Bad Astronomy

A Clear View of Alaska—and Maybe Our Future

A rare, nearly cloudless view of Alaska from space.

Photo by Jeff Schmaltz/NASA/LANCE MODIS Rapid Response Team/NASA GSFC

Alaska, it so happens, is pretty big. If you take Alaska and subtract Texas, the amount left over is still bigger than Texas.

Given that, plus the usual atmospheric conditions, it’s pretty rare to get a picture of the nearly the entire state free of clouds. But that’s just what NASA’s Terra satellite saw on Monday:

What an amazing shot! The snow-covered mountains in the southeast really stand out, and you can see a forest fire raging farther to the west. I know we’re seeing a huge swath of land, so the scale is huge—the picture shows an area about 1,500 kilometers (900 miles) across—but it’s still striking not to see any real signs of human activity here.

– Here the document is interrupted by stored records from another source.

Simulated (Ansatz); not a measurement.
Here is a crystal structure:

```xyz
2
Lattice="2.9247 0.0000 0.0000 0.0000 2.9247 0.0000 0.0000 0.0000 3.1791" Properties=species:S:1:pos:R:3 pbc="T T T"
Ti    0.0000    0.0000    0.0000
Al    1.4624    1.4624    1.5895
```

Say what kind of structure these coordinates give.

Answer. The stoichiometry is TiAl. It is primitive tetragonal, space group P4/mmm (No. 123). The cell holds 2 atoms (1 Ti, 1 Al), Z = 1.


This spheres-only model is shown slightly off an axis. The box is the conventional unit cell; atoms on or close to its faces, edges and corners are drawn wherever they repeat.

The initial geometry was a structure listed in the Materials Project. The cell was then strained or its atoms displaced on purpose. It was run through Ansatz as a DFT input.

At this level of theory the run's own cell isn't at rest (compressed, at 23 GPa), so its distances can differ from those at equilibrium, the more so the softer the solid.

Or are we? The reason the state is cloudless is because of a huge high-pressure system squatting over the state. This has also brought record high temperatures to much of the state. This reminds me of the same sort of system that’s been plaguing Greenland and which caused record ice melting last year.

A new study just came out possibly linking that Greenland system to global warming. It’s not a direct link; that is, it’s not that things are warmer now so we got more melting. What may be happening is that the changing climate is affecting the pattern of the jet stream, causing warmer high-pressure systems to sit and stay in one place in what’s called a blocking pattern.

In other words, weather patterns are changing because the climate is changing. The Arctic climate system in particular may be undergoing a rapid evolution due to changing conditions there; loss of sea ice (which exposes darker water, increasing the amount of heat absorbed from sunlight), the wobbling of the jet stream, and more subtle variations are playing havoc with the normal weather.

The melt in Greenland and the high temperatures in Alaska may be more signs—like we needed more—of the reality of climate change. Even scarier is the fact that the climate models used before didn’t predict this sort of thing. The climate is very complex, and it’s hard to model it accurately. This is well-known and is why it’s so hard to make long-term predictions.

But before the deniers crow that climatologists don’t know what they’re doing, note this well: The predictions made using these models almost always seem to underestimate the effects of climate change. That’s true in this case, too. So it’s not that the models are wrong and therefore climate change doesn’t exist. It’s that the models aren’t perfect, and it’s looking like things are worse than we thought.

We’ll know better in the next couple of years, as more data are taken of these blocking systems. That view of Alaska is beautiful, to be sure, but with a notion of what it may really mean, ironically, it’s also chilling.

(Note: There is some noise that President Obama, finally, after five years in office, may soon try to take some action on this issue. I hope he does, because I’m tired of hearing talk about it. I want to see progress.)